As South Africa prospers, so does the brand it represents. According to Minister in the Presidency Essop Pahad, Brand South Africa’s weight in the global marketplace is today valued at over half a trillion rand (over R500-billion).
Delivering the budget vote of the Government Communication and Information System (GCIS) in Parliament in Cape Town on Tuesday, Pahad said that a brand equity study first conducted in 2003 had valued Brand South Africa at R379.5-billion.
Because of the work since done by the International Marketing Council (IMC) to elevate awareness of the country, this value, he said, was now R516.6-billion.
This valuable imprint on popular consciousness – which is what an established brand represents – coincides with a move by the IMC to extend the South African country brand formula from the borders of the United Kingdom and the United States to emerging economic giant India.
Sharper country profiling
The IMC – now a registered public entity – has brought about a sharper international profiling of South Africa as a dynamic emerging market with an image now less tied to its dramatic liberation from apartheid.
The IMC, Pahad added, had over the past year forged a closer working relationship with the Department of Trade and Industry (DTI) – which also markets the country abroad – resulting in the hiring of a joint brand manager. The IMC and DTI recently collaborated on a successful trade mission to the United States, an important source of foreign investment.
The IMC also recently hosted a conference where the leading international news editors engaged South Africa’s government and communicators on news selection so as to create a more balanced picture of the African continent.
With South Africa gearing up to host the 2010 Fifa World Cup, the IMC’s work is expected to increase.
The GCIS, the IMC, South African Tourism and the communication unit of the 2010 Local Organising Committee were all working together to co-ordinate South Africa’s communication around 2010, Pahad said.
Riding the economic boom
When the Government Communication and Information System (GCIS) was established in 1998 to keep South Africans informed of the progress made and challenges encountered by the developmental state, SA’s gross domestic product (GDP) growth stood at just 1 percent.
GDP growth is now hovering at around 5%, although some market watchers, taking into account the difficulties of measuring South Africa’s large informal or “second economy,” believe the government’s target of 6% GDP growth by 2010 has already been achieved.
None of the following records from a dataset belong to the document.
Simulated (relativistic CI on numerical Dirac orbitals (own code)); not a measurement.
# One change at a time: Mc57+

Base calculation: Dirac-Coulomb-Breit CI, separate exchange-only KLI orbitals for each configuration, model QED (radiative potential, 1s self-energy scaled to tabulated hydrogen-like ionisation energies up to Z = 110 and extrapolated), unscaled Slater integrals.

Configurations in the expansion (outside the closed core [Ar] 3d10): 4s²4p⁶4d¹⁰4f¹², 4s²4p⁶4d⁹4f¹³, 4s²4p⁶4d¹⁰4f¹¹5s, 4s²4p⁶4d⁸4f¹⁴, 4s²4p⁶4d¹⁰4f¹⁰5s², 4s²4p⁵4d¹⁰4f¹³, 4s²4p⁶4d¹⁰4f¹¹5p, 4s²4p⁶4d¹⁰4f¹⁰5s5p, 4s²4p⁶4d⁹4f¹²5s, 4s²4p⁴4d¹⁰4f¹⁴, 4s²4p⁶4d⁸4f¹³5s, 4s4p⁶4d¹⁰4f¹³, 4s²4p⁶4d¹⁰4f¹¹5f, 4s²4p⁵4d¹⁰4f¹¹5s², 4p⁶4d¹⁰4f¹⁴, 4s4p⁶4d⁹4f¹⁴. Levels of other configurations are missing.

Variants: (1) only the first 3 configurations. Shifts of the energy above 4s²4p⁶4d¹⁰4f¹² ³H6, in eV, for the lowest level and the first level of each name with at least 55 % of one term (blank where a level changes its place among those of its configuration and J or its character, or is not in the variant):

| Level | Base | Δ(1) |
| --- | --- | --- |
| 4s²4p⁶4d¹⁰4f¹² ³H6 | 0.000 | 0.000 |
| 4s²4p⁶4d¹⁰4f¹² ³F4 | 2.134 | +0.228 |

Speaking at a residents’ meeting in Mitchell’s Plain in Cape Town on Tuesday, Pahad said: “Some of us think, including [President Thabo Mbeki], that actually our economy is growing much faster than the official statistics demonstrate.”
Pahad said more foreign direct investment was needed, especially in manufacturing, along with increased value-addition, for more jobs to be created in the country, but added that the climate had now been created for this to take place.